Simplot Ethanol Plant Closes
The J.R. Simplot Company has closed its Caldwell, Idaho, ethanol plant.
Built in 1985, the plant was designed to convert potato by-products from the nearby potato processing plant to fuel grade ethanol, which has been marketed throughout southern Idaho, primarily by Stinker service stations.
Simplot Food Group President Kevin Storms said the plant was closed because there was not enough potato feedstock available to operate on a profitable basis. The facility had been producing approximately one million gallons of ethanol a year. Its capacity was 2.4 million gallons.
Storms said there are two reasons for the reduction in feedstock efficiencies in potato processing which have reduced wastes, and a scaleback in capacity of the potato-plant from seven production lines when the ethanol plant was built, to three lines today. Three of the lines were closed in a 1997 restructuring and a fourth placed on standby in 2003.

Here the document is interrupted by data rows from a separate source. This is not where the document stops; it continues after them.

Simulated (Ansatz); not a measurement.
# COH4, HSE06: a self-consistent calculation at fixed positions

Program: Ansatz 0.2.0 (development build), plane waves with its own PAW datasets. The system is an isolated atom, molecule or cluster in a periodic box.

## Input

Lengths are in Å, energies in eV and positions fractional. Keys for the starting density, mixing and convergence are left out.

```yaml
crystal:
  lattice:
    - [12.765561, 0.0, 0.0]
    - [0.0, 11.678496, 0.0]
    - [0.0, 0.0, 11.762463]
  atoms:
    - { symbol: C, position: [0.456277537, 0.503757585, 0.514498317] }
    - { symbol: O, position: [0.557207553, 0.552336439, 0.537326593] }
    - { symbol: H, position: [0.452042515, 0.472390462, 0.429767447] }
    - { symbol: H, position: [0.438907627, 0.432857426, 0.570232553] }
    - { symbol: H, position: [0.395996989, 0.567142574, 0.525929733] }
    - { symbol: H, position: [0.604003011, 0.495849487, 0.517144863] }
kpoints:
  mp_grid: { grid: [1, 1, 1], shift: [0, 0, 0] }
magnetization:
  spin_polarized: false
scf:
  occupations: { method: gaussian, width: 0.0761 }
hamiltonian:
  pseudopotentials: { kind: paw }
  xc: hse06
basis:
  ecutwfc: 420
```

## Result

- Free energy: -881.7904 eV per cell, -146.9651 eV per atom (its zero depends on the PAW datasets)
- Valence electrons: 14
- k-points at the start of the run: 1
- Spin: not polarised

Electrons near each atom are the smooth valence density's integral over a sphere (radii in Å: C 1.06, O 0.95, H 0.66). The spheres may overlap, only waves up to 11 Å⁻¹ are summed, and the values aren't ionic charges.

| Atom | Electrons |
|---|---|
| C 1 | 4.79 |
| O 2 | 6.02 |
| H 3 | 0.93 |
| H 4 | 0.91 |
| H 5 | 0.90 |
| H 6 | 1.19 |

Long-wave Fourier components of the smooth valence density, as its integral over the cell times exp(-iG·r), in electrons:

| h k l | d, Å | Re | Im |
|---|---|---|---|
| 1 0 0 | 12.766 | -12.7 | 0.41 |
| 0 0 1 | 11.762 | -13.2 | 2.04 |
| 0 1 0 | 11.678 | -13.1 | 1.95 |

He said there is interest in the facility by a potential buyer, but no definitive agreement is yet in place. It would be imperative that a new operator use feedstock in addition to potato by-products.
The plant employed nine people. All six hourly employees displaced by the closure had the opportunity to transfer to the Caldwell potato plant. The three salaried employees were allowed to apply for openings elsewhere in the Simplot Company.
Simplot closed a similar ethanol plant at Heyburn, Idaho, in May 2003, concurrent with closure of its potato processing plant at that location.